Streaming Weekly December 2016 1.0
It might be cold outside, but our contributors are stoking the fires of your streaming queues with three recommendations to kick off December. If you already saw all the new movies in theaters or just need a night in, check out the best of what the streaming services have to offer. So grab some eggnog, yuletide–whatever that is–and the popcorn and have a happy movie watching weekend as the holiday movie season continues!
via Blaine Grimes
The Night Manager (Amazon Prime) – We’ve been fortunate to see several adaptations of literary spymaster John le Carré hit the big screen over the past few years. There was Thomas Alfredson’s Tinker Tailer Soldier Spy in 2011, A Most Wanted Man in 2014, and Our Kind of Traitor earlier this year. And now, based on the novel of the same name, The Night Manager has completed its run on AMC and made its way to Amazon’s streaming service. This six-episode miniseries—directed by Danish filmmaker extraordinaire, Susanne Bier—follows Jonathan Pine (Tom Hiddleston), a nighttime manager at the hotel who is recruited by British secret service and tasked with infiltrating the inner circle of notorious arms deal Richard Roper (Hugh Laurie). The show is packed with all the international intrigue and twist and turns we expect from a le Carré adaptation, and the narrative is packed full of so much information and so many characters that it benefits greatly from a binge-viewing. And the beautiful Mallorca set pieces are sure to bring you some warmth this winter season. If you’re a fan of more measured approaches to spy stories, you will not want to miss The Night Manager.
via The Film Avenger
via josh Crabb
The Witness (Netflix) – No, not that Witness starring Harrison Ford–which is a great movie–but the new documentary from first-time director James Solomon. Investigating the murder of Kitty Genovese, a famous New York murder made notorious for the 33 alleged people who witnesses the murder but did nothing, Solomon follows Kitty’s younger brother Bill Genovese on his quest to find some measure of peace with Kitty’s senseless murder. Bill returns to Kitty’s Kew Gardens neighborhood to interview some of the original witnesses cited in the New York Times report of the murder, and is shocked by some of the details he begins to uncover.

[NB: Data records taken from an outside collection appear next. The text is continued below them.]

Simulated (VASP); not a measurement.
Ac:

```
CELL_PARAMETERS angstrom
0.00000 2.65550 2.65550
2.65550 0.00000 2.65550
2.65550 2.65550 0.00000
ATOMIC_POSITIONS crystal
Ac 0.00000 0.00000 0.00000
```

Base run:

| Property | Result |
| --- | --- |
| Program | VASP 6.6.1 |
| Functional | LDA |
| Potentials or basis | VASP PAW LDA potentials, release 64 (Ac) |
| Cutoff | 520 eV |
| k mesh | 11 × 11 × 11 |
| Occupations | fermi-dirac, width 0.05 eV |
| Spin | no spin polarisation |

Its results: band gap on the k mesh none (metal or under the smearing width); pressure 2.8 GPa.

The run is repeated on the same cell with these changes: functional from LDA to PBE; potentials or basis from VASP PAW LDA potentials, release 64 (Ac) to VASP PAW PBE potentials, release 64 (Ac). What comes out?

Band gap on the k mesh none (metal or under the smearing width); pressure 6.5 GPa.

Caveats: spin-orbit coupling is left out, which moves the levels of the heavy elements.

There have been many comparisons to the Serial podcast and I would say it fits the bill aside from the massively interesting person of Bill Genovese. He has a unique, dogged quality in his search to uncover more, but the movie slowly reveals a much more profound, powerful narrative to Bill’s quest. The final two sequences of the film where Bill talks to the son of Kitty’s murderer and he has the murder reenacted are some of the most impactful and emotional cinema veritae I have seen since Joshua Oppenheimer’s The Act of Killing. If this is not at least in the running for the Oscar I will be massively disappointed in the Academy. Go see this now!